Last December, U.S. Customs and Border Protection agents stopped Bishop at the California-Mexico border as he tried to smuggle almost 300 pounds of marijuana into the country. He pleaded guilty in February to unlawful importation of marijuana.

“Somewhere this went awry,” Moskowitz said.

Even though he lost his way, Bishop told Moskowitz he still believes that God was with him for every step.

“I fell off the way. But my God has never forsaken me,” he said.

According to The Columbian, the church Bishop started with his now estranged wife, Michelle, grew to be one the largest churches in Clark County that targeted “people who don’t do church” as well as Christians in need of grace and a second chance.

When Bishop stepped down as senior pastor in November 2015 he was said to have gone to Mexico for alcohol abuse treatment. He also was reportedly involved in ministry there.

Prosecutors argued that Bishop’s cellphone records provided a different picture of what he was doing in Mexico which show his wife and son as eager accomplices, according to The San Diego Union Tribune.

An FBI analysis of text messages between the family suggest that the Bishops’ adult son, David, who was also living in Los Cabos, held a position in a cartel operating in the area.

In November 2017, David questioned if his father was “in the right place to talk like real business partners.”

Bishop responded: “I have been dead f---ing serious about sleeping. Working. I got a haircut and bought business clothes. I am doing what I have to do and there are elements of risk and even danger.”

He continued: “International trafficking is kind of a big problem if you get caught. If I am am [sic] going to be in this biz at any level, it has to be with different people.”

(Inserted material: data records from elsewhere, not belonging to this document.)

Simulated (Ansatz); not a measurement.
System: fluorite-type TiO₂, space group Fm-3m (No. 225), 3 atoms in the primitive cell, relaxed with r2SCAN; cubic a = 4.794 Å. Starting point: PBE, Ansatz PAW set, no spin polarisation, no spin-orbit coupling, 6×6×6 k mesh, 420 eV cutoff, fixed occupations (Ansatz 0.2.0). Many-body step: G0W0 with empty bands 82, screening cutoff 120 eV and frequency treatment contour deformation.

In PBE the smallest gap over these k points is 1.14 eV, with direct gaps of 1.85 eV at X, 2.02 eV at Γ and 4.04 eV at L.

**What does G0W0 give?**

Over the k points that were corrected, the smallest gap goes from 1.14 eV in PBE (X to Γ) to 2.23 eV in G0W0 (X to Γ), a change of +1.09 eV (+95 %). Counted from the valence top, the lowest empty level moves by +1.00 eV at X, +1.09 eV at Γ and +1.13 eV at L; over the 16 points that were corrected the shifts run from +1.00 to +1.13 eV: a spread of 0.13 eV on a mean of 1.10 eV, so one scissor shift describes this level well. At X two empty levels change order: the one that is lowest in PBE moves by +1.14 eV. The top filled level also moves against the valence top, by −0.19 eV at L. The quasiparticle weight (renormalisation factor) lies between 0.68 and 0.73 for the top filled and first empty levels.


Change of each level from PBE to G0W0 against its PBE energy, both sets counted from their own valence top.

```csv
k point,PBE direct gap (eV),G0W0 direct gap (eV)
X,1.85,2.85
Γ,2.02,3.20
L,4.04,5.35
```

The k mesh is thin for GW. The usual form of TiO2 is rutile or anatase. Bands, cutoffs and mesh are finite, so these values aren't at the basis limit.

His wife, Michelle, often encouraged his smuggling and was in turn happy to direct how the money he earned was spent, including on a cruise, a Disney trip, schooling and a car, prosecutors said.

“Be honest and tell them how the money was acquired … Just kidding ... We have a house baby,” Bishop texted his wife, according to the FBI’s evidence reported by the Tribune.

In one text message, Bishop allegedly wrote: “Are you happy is the main thing ... Cleaning money. Your job … Would you have imagined we would be in this place? What a blessing.”